Ms Joyce Mpanga. Courtesy Photo.

What you need to know:

Her life story is one of successfully upending assumptions about women, in ways that are noteworthy for Uganda, writes Brian Magoba.

Considering her achievements, both personal and national, one wonders why Joyce Mpanga and the world she inhabits ever lamented her being born a woman. “From the very beginning, socialisation tells me it is a pity I was born a woman,” she told spoke.com.

She was echoing sentiments once expressed by her grandfather, Gabriel Sserunyiigo, who said her gender could be a hindrance as she applied her intelligence. Her life story is one of successfully upending these assumptions, in ways that are noteworthy for Uganda.

For instance, she contributed to efforts to formulate a gender-sensitive constitution that protected women, allowed them greater and more direct participation in Uganda’s political processes, and revised the laws to allow Ugandans to define their citizenship by their mothers.

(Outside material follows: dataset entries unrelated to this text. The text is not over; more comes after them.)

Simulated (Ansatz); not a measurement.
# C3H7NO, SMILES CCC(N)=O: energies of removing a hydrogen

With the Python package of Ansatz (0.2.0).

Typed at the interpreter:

One result of such collective efforts was Uganda celebrating its first International Women’s Day in 1985. Consider that Uganda’s Gender Inequality Index ranked 116th out of 146 countries in the Social Institutions and Gender Index’s Human Development Report of 2011 and you then appreciate the significance of feminists like her.

Her hands-on approach to effecting positive change, an increasingly rare thing even for those not born into privilege like she was, is another reason Ugandan history will celebrate her. Her father, Atanasio Ssewannyana Masembe, was a Buganda loyalist in charge of the Mengo Palace, and her husband organised Sir Edward Muteesa’s passage to exile in 1966.

How she raised her family testifies to this. Exiled in London in 1966, at home, she maintained Kiganda culture so that her daughter, Lydia, could learn tradition. Yet, as an English teacher at a primary school in England, she could have chosen to alienate herself totally from her culture and raise a child deficient in their mother-tongue and its attendant culture.

Her consistency with such patriotic causes, her example of not delegating parenthood to a maid just because she could, and her exemplary interpretation of emancipation as making for better women instead of transforming them into men, is why she is listed in the 2012 Who is Who Book Of Records.

Factfile:
Born 1934
Attended Gayaza High School
B.A. in History from the UK
Master of Science in Education from Indiana University, Bloomington
Chair, Uganda Council of Women (1986-1988), Women MP, Mubende District (1996-2001)
Minister of State for Women and Development (1987), Minister of State for Primary Education (1989 to 1992).